Mooc,deux: and the Feral

Many hackles are rightly raised by the ubiquity of this word “disruption”, and its implications for the business of higher education; but the best MOOCs do not deal in the bourgeois concept of disruption, they deal in a very real rupture that is confusing to us all. Something convulsive. A monstrous birth.If the best MOOCs show us that learning is networked, and that it has always been, then learning is more rampant than we’ve accounted for.

-Sean Michael Morris and Jesse Stommel, A MOOC is not a Thing: Emergence, Disruption, and Higher Education

Morris and Sommel rightly point out that learning has always been more ubiquitous than many in our industry have supposed, and admirably aim to break down the distinction between formal and informal learning. But I’m concerned that nothing so radical has been born, rather, the MOOC-as-technology is a bourgeois, technologically-enabled system designed to “capture” learning, and to try and contain it. Roger Whitson wrote that “There is no-outside MOOC, or there is nothing outside the MOOC,” which illuminates the point that, if not for the enclosure of learning by institutions of education (in most cases, higher education), then there’s no sense in going to such great lengths to define and theorize the MOOC. Instead, by supporting the idea that there is nothing outside of the thing, it grants domain of all learning to the MOOC, and more importantly, to the institution in control of it. The MOOC, both as a concept and as a technological product,seems to be a very big enclosure designed to broaden the perceived role of education in learning. Fundamentally, education is a discursive regime, and the MOOC will continue to contribute to it, rather than disrupt it. Still, harnessing the interest that many people have in learning new things is a very broad-minded ideal, and the people who have built these systems are equally high-minded and considerate of that social good:

The question we should ask ourselves isn’t whether we’re going to achieve equality between students at the University of Pennsylvania and students in the general public. Instead we should ask if, through the use of technology, we have improved the quality of the experience for each of these students separately. We want all students to be better off than they were before. -Daphne Koller, MOOCs on the Move: How Coursera Is Disrupting the Traditional Classroom

But the more concrete issue is that the MOOC-as-technology and the MOOC-as-concept are not easily separated, because one enables the other. The thinking here follows from thinkers like Foucault and Bourdieu, from whom already existing relationships will continue to define the structure of cultural (and therefore institutional) codes. MOOCs will continue to be designed to trace and map out previously “informal” modes of learning that will become a template to be enforced in the future, to capture the feral in the hope of making it more useful for educators, for better or worse.

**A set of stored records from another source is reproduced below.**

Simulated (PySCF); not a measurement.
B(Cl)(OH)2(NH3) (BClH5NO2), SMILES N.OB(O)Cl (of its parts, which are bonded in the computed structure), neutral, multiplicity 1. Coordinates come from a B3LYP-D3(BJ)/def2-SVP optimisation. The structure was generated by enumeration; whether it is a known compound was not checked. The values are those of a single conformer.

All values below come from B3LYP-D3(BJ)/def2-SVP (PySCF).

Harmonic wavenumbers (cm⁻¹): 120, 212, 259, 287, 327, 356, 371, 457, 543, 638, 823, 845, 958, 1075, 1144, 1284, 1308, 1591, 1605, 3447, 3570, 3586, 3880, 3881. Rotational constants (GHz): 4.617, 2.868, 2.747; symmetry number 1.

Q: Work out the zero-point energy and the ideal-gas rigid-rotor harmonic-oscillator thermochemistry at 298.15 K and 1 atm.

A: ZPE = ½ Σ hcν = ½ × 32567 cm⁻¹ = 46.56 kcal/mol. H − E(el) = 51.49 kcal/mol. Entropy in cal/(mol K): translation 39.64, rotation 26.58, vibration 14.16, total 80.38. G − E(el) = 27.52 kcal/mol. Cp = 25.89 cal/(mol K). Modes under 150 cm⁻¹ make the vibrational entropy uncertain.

I’m hoping it is for the better, although my chief reservation as a champion of the feral is this: the MOOC-as-concept still acts as an enclosure which educators can use for the “invention, metamorphosis, deformation, and reinvention” of learning, and the relationship between student and educator won’t be dialectically resolved. The power is still in the hands of the educator while the student is still acted upon, no mediated through the form of an ever-expanding enclosure. Many people take on a feral state in their interactions with formal education, as it constantly shifts its boundaries, its cities and deserts. MOOCS are only useful to the domesticated to promote their efficient and purposeful use of the educational system, which is the expectation placed on individuals as they enter into educational space as students. Already, it has been noted that the MOOC-as-technology is already in danger of failing to meet even the defined role of “student,” not even because it provides too much structure, but because through a lack of communication, it doesn’t provide enough:

The primary issue is the almost complete lack of personal interaction.  This dearth of connectivity applies to both troubleshooting and to the actually class experience. -Andrew Smyser, A Student’s Perspective on MOOCs

The truth is that most people do not experience the our institutions as a city, but rather as a wilderness on the edge of civilization. Complex systems intermingle, sometimes fluidly, and in this case, sometimes not. The main problem is that there needs to be much more unstructured ineraction, but instead, there’s very little interaction whatsoever. The theorizing and designing of technological and conceptual systems like MOOCs aim to provide more space for feral interaction, but given the structure of “one-teaching-to-many” and the control it requires, it still maintains the student/non-student structure of an educational institution while failing to meet that standard. My hope is that more than the educators, the students will (and should) do those things in any class setting, and the MOOC-as-technology and MOOC-as-concept will prove to be yet another enclosure for educators and students to be navigate in, and ultimately around.